Nothing is logged to say that an unlink failed.
Comment From: antirez
Sorry we don't offer support for the Windows port since the code base is different. Please report to the Microsoft open source team.
Comment From: antirez
Sorry I was not aware Azure does Linux as well...
So here the issue is that: 1. AOF gets killed by signal 9 by another process, for some reason. Do you have an idea why this happens? 2. The disk is full after some time because of "1".
So the problem appears to be we should cleanup the temp file when the AOF rewriting process fails. However this does not fix, in your specific case, the root issue that appears to be the process is killed by signal 9. The reason why the process is killed in your environment could be the Linux OOM killer.
Comment From: aijanai
Hi, I'm experiencing the same on AWS, Ubuntu 16.04, Redis 3.2.8.
In my case, it's probably due to too much memory allocated to Redis itself, leaving too few for background tasks like AOF and/or dumps. This caused the disk to fill up due to these files being left around.

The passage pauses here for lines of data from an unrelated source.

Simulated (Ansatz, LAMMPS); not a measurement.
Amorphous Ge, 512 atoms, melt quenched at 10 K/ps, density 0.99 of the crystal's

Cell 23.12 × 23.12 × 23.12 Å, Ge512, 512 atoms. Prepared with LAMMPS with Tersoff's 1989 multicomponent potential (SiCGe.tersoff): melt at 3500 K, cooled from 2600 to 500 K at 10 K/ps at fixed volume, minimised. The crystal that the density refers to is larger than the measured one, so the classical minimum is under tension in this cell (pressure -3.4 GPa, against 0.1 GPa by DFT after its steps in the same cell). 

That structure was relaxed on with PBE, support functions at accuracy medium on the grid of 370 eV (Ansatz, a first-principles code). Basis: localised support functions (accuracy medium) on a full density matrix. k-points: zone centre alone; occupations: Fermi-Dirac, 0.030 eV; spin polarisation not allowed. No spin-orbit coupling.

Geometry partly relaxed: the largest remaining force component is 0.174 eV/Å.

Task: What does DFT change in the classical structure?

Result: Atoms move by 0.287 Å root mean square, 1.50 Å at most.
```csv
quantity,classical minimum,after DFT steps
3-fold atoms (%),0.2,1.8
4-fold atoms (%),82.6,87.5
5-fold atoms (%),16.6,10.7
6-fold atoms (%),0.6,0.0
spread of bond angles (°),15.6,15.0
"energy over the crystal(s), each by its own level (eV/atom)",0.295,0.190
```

I'd strong agree with purging these files upon failure. But it would be even better if Redis spared some of the memory dedicated to the cache itself for the housekeeping tasks like the AOF/dump; this way I wouldn't have to bear in mind to leave some memory to other things that are not Redis so that Redis can take care of itself :)
Comment From: jameshartig
We've been having this happen to us. In the most recent case, the temp files were taking up 15gb on the drive within minutes (see timestamps below) and the server ran out of space so all new rewrites were now failing because there was no disk space. While I agree the the "root" of the problem is that the process is getting killed by OOM but even if the memory problem gets fixed, the box will continue to have rewrites fail since it has 0 bytes left on the disk.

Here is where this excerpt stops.